What a strange and haunting book this is--about a strange and haunting period in our history. . It’s a book that could only have been written by someone with long experience and an ability to make his story almost as complete an act as living itself.
This was a fantastic read. I'm a sucker for old Hollywood. Sigal lived it in between two worlds, the glamorous and the wretched. One minute he's schlubbing low end writing talent to angry execs and running into gangsters, the next minute he's laughing at a party with Humphrey Bogart. Before his Hollywood days he tried to assassinate nazis and after his days in Hollywood he went on to have an interesting life; living with novelist Doris Lessing and getting mixed up with the FBI and Jimmy Hoffa. A true story that reads like a noir.
Very enjoyable backstage Hollywood stories, told by someone clearly born to spin a yarn, and delivered in the crisp, deadpan style of a 40s private eye thriller. More name drops than any movie lover could ask for, although I lost interest when it turned focus to the author's rampant sex life. I'm sure it was fun, but feels uncomfortably misogynist in the telling.
The adventures of a Communist talent scout in 1950s Hollywood. Sigal wrote this book at age 89, but it's full of youthful insolence. He name checks just about every star of that era. Fun read for those interested in the blacklist period of Hollywood.

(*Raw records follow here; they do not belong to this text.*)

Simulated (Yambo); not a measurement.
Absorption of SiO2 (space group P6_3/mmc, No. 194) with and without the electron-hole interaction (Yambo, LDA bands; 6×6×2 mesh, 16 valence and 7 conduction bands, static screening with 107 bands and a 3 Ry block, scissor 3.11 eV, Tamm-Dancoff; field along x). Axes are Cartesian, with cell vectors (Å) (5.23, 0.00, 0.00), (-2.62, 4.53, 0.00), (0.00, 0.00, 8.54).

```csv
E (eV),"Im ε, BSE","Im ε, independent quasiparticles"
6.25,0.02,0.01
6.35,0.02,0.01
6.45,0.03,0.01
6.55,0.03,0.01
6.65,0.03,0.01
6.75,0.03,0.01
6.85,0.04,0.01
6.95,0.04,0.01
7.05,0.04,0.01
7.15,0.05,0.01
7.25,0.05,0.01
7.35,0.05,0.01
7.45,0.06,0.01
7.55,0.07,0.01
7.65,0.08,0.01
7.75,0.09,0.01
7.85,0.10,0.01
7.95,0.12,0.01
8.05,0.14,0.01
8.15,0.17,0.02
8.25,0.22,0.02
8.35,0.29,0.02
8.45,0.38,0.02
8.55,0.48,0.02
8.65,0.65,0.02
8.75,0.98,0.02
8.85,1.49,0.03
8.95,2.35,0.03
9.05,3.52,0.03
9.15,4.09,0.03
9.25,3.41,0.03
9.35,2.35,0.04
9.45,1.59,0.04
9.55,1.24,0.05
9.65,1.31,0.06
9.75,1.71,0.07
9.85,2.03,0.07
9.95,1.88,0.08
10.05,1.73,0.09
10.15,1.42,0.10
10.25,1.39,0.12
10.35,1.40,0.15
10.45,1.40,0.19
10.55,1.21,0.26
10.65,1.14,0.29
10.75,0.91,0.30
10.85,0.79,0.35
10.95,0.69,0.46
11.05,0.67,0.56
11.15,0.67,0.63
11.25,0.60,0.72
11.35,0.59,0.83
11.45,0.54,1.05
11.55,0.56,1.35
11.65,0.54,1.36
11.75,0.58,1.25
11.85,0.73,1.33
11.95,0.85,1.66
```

An engaging and often very funny memoir of Sigal's time as a Hollywood agent in the 1950s, relentlessly hustling on behalf of his stable of actors and screenwriters against the background of America's "Red Scare" and the McCarthy witch-hunts. Under constant surveillance by the FBI, (his relationship with his assigned agents takes a hilarious turn towards the end of the book), he constantly tours all the studios, premieres and parties in search of the next big deal, while forever lusting after his female boss and carrying out various pranks as part of his Communist group.
Although the book is fast-moving and punchily written, it lacks a true narrative throughline (beyond starting with Sigal accidentally becoming an agent and ending with him being fired), and lands as an episodic slice of life of this fascinating character, but little more. However, although he disguises the identities of many of his Communist "fellow travellers", he's more than happy to name names when it comes to the big stars he comes into contact with, and old Hollywood gossip-hounds will have a ball with his salacious and often sad tales of the studio system at it's post-war peak.
Highly recommended for anyone who enjoys old showbiz tales, and as an aside, it would make a great starting point for a "Mad men" style TV show!